Wednesday, November 15, 2006

Estimation of Bare-Soil Evaporation Using a Calorimetric Approach with Heat Flux Measured at Multiple Depths.

Joshua Heitman, Iowa State Univ, 1718 Crawford Street, Boone, IA 50036, Thomas Sauer, National Soil Tilth Lab USDA-ARS, 2150 Pammel Dr., Ames, IA 50011-4420, United States of America, Robert Horton, Iowa State Univ, 2543 Agronomy Hall, Ames, IA 50011, and Thomas DeSutter, USDA-ARS, 1524 Duff Ave., Ames, IA 50010.

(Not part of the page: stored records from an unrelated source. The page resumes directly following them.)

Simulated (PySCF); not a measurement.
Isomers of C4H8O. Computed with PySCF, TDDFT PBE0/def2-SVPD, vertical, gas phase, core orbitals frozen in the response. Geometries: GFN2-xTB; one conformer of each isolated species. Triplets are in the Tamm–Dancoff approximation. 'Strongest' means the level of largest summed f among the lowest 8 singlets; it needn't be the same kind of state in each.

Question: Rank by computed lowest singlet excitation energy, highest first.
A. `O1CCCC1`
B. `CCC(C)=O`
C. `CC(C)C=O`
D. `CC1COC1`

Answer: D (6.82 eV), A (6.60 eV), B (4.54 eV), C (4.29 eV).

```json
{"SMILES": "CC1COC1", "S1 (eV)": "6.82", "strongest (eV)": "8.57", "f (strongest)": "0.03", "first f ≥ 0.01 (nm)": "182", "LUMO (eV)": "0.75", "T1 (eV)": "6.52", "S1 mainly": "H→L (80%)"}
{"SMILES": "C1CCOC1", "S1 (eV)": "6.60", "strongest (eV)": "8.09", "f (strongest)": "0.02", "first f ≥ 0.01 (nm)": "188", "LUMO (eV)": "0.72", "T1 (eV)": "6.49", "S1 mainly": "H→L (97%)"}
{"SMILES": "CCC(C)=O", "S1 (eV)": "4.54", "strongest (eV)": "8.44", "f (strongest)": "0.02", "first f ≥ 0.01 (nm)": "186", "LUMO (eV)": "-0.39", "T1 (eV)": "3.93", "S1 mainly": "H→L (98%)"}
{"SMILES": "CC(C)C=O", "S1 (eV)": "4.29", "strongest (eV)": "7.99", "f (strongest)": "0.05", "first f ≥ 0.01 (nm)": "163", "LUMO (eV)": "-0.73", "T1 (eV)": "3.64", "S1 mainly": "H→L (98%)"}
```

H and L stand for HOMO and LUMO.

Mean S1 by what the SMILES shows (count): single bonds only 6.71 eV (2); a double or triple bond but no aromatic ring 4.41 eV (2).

An assumption in calorimetric methods for soil heat flux is that sensible heat terms can be balanced (i.e., if the heat flux is known at one depth, the heat flux at another depth may be determined by monitoring the change in heat storage). Latent heat from water evaporation is assigned to the energy balance at the surface. Despite this convention, evaporation occurs within the soil and represents a large potential heat sink. A soil energy balance would include a latent heat term in addition to the calorimetric terms. This provides an additional unknown term that could be calculated by monitoring soil heat flux at two depths. Experiments were performed in a bare field environment to evaluate this calculation of latent heat.  We used three-needle heat-pulse sensors to monitor soil heat capacity, thermal conductivity, and temperature from 0.6 mm to 7 cm below the soil surface. From these data we calculated soil heat flux and changes in heat storage. This information was used in the calorimetric approach, but with the soil heat flux known at both the upper and lower depths. The residual from this calculation (i.e., the net heat flux minus the change in heat storage) was treated as latent heat associated with water evaporation. These residuals provide an estimate of the temporal pattern of evaporation for a given depth increment. Daily summation of the residuals was compared to independent measurements of evaporation from mini-lysimeters. Our approach showed strong agreement with estimates from the mini-lysimeters (within 0.1 mm per d) between rainfall events, but poor agreement for periods immediately after rainfall events. Possible reasons for this disparity will be discussed. The calorimetric approach used here shows promise for providing additional information in the surface energy balance and showing temporal patterns of evaporation.